It was a truly historic occasion celebrating Manchester’s Gothic credentials on the world stage, as The International Gothic Association – a worldwide body for academics, artists and performers interested in Gothic culture– came to the city for its 14th conference from the 31st July – 3rd August.

2018 marks the first time this prestigious event has been held in Manchester, and follows on from the conference being hosted in cities across the world including Cholula in Mexico and Vancouver in Canada. The conference took place in and around Manchester Metropolitan University, with this institution being home to The Manchester Centre for Gothic Studies.

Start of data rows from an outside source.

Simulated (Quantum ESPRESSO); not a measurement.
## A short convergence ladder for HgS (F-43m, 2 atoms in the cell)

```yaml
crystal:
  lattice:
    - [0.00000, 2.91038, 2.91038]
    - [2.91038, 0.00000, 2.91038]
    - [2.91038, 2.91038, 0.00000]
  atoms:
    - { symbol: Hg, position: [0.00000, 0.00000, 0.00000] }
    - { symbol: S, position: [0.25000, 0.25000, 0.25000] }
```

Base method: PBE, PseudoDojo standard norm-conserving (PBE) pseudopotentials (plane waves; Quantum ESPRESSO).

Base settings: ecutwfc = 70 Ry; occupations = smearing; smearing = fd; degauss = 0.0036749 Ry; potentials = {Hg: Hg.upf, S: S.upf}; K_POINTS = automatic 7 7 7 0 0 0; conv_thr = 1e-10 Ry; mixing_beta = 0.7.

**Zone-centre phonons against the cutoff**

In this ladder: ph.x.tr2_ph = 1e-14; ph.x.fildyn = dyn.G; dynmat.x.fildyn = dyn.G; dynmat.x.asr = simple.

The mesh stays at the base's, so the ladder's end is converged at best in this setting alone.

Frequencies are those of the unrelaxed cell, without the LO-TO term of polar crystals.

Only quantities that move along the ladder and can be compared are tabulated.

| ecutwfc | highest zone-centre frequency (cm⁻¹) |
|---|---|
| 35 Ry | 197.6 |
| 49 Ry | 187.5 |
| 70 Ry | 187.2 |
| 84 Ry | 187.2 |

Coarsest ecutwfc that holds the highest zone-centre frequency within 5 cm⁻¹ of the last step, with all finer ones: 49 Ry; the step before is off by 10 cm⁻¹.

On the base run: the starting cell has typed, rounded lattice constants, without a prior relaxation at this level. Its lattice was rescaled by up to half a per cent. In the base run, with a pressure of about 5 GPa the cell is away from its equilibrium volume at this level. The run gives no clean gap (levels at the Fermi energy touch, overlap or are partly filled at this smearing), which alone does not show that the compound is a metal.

2018’s conference took the theme of ‘Gothic Hybridities’ with a focus on ‘Interdisciplinary, Multimodal and Transhistorical Approaches’ in particular. The programme consisted of a number of panel events during the day, allowing for the academics to present their work, as well a range of events in the evenings – many being part of The Manchester Gothic Festival 2018, running this year from 1st -5th August so to co-incite with the conference.

Over 300 delegates attended the conference, registering from noon onwards on Tuesday 31st July. Ever-innovative and engaging, there was then the choice of an IGA Postgraduate Researchers Board Games Social at the Conference Suite within Manchester Met Students’ Union Building, followed by a beautiful opening event for the IGA at the historic Manchester Art Gallery in the evening.

The opening event proved highly popular, with the first floor galleries packed with attendees, as well as a range of Gothic Manchester inspired music from the Manchester String Quartet.

An opening address was given from the Lord Mayor of Manchester June Hitchen, as well as a speech from Professor Malcolm Press, Vice-Chancellor of Manchester Metropolitan University. The Manchester Centre for Gothic Studies’ Linnie Blake also spoke, emphasizing the importance of the event in Manchester and range of opportunities people could enjoy in the city. With the stunning painting of ‘The Sirens and Ulysses’ by William Etty in the background of the stage – capturing a key moment of tension in Homer’s Odyssey – this gave an additional dramatic flair to proceedings.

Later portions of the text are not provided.